The effect of feedback on the emission properties of the Warm-Hot Intergalactic Medium

TL;DR

This study uses cosmological simulations to analyze how feedback mechanisms like galactic winds influence the X-ray emission of the Warm-Hot Intergalactic Medium, affecting observable signals and the unresolved X-ray background.

Contribution

It provides new insights into the impact of galactic winds and other feedback processes on the emission properties of the WHIM using detailed hydrodynamical simulations.

Findings

Galactic winds double the emission from galaxy clusters and WHIM.

Oxygen line emission increases threefold due to galactic winds and 20% with a top-heavy IMF.

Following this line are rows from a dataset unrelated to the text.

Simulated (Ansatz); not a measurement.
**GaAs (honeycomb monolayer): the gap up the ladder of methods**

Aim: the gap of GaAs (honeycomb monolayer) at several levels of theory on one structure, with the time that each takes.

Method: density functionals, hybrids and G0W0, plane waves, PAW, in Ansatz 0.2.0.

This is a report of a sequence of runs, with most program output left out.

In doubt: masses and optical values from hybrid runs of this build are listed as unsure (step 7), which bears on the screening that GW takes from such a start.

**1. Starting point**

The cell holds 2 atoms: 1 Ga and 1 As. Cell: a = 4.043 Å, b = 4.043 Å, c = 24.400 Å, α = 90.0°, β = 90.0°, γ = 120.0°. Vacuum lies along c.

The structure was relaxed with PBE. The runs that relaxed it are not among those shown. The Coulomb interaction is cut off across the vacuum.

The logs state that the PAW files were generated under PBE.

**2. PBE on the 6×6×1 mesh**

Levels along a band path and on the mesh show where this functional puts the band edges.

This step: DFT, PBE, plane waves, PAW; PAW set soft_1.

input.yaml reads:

Faint groups and WHIM may account for half to all of the unresolved X-ray background.

Abstract

At present, 30-40 per cent of the baryons in the local Universe is still undetected. According to theoretical predictions, this gas should reside in filaments filling the large-scale structure (LSS) in the form of a Warm-Hot Intergalactic Medium (WHIM), at temperatures of 10^5 - 10^7 K, thus emitting in the soft X-ray energies via free-free interaction and line emission from heavy elements. In this work we characterize the properties of the X-ray emission of the WHIM, and the LSS in general, focusing on the influence of different physical mechanisms, namely galactic winds (GWs), black-hole feedback and star-formation, and providing estimates of possible observational constraints. To this purpose we use a set of cosmological hydrodynamical simulations that include a self-consistent treatment of star-formation and chemical enrichment of the intergalactic medium, that allows us to follow the evolution of different metal species. We construct a set of simulated light-cones to make predictions of the emission in the 0.3-10 keV energy range. We obtain that GWs increase by a factor of 2 the emission of both galaxy clusters and WHIM. The amount of oxygen at average temperature and, consequently, the amount of expected bright Ovii and Oviii lines is increased by a factor of 3 due to GWs and by 20 per cent when assuming a top-heavy IMF. We compare our results with current observational constraints and find that the emission from faint groups and WHIM should account from half to all of the unresolved X-ray background in the 1-2 keV band.